Re: West Coast Drive: Bellypan
 

The best tool for cutting G10 and other fiberglass is a Fein tool. Since Fein's patents recently expired, you can now get similar oscillating cutting tools from other manufacturers like Bosch, Ryobi, and Dremel. Home Depot has a nice selection.

The semicircular metal blades with small triangular teeth work best, and won't break skin if you accidentally bump the tool while in operation.

The dust is a very serious concern! Breathing in the dust from cutting fiberglass can cause silicosis. This is another reason to use an oscillating cutter, rather than a rotozip or dremmel tool. The oscillating tool doesn't throw the dust very far (an inch or so for the majority of the dust). Easy to clean up, and not airborne.

-- Len

Re: West Coast Drive: Bellypan
 

Be mindfull and take care when using this method as you are creating cross part geometry and dependence. This can be no problem at all, but if the referenced part is modified or removed your very likely to encouter difficulties with constraints and missing reference geometry.

I would reccomend a more time consuming, but more stable method in which you do not project geometry and instead insert the tabs and thru holes for mounting in a seperate sketch from the truss pattern. In this sketch either measure or look up the mounting hole patterns and geometry for the hardware you're including and manually set the spacing for your holes with a dimensioned sketch.

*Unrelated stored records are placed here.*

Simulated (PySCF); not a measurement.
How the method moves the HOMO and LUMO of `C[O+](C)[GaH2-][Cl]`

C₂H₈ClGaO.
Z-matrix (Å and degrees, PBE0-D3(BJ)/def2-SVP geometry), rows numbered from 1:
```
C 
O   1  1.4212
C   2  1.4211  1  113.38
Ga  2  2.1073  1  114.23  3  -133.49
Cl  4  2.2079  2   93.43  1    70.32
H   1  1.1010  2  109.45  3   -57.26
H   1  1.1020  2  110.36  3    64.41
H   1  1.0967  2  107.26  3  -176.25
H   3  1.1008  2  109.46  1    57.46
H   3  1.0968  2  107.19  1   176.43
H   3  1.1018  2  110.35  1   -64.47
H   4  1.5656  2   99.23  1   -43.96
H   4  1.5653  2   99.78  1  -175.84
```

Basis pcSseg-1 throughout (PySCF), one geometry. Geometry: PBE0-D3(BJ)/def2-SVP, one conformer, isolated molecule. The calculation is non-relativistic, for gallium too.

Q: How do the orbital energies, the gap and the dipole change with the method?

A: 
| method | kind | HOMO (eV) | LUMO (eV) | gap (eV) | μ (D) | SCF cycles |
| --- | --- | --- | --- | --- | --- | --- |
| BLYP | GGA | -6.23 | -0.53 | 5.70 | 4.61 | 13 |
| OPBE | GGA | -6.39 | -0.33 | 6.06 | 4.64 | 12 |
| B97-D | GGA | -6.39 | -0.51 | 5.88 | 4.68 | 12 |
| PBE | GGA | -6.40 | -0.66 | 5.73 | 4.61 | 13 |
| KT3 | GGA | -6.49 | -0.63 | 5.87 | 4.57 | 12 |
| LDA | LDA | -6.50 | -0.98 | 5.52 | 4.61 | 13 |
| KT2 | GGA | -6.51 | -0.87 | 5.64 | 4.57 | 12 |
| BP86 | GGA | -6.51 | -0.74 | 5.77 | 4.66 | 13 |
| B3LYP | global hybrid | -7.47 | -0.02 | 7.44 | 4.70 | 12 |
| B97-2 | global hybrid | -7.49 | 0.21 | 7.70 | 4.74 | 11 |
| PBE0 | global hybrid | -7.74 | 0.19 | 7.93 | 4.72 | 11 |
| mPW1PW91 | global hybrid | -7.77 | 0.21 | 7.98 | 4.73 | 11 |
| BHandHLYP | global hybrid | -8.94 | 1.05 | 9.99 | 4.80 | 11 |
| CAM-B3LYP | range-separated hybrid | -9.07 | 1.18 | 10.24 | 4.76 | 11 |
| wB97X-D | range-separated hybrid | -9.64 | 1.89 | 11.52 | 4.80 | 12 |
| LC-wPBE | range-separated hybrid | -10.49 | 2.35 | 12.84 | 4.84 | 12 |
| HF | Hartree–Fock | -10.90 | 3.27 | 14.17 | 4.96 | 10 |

Re: West Coast Drive: Bellypan
 

We've used everything fron 6-32 for Victors up through 1/4-20 for the PDB. As long as you are careful while tapping to keep it straight and get it in one shot (use a cordless drill), you do get enough thread engagement to hold, so long as you don't over-torque the fastener.

Re: West Coast Drive: Bellypan
 

Does anybody know if a sheet of garolite is heavier or lighter compared to polycarbonate of the same thickness?

Re: West Coast Drive: Bellypan
 

G-10/FR4 is .067 lb/in^3 and polycarbonate is ~.044 lb/in^3.

The garolite is unquestionably far stronger in this application however. Although commonly used as panels by teams, it is a very poor choice for a structural bellypan (some people will disagree on the basis that they've done it and it works, but it's very inefficient for the same strength).

Re: West Coast Drive: Bellypan
 

Yeah, cross-part references can get pretty tricky. I put each component (or type of component) in a separate sketch and extrusion feature so that if I change something, it's easier to deal with. You can also break the adaptivity and make it a normal part so you don't need to worry about it.

Re: West Coast Drive: Bellypan
 

Garolite G10: http://www.matweb.com/search/DataShe... d5f85&ckck=1

G10-FR4 may be slightly different because the "FR4" stands for "Fire Retardant" (implying a different chemical composition for the resin), as explained in the notes section of that link.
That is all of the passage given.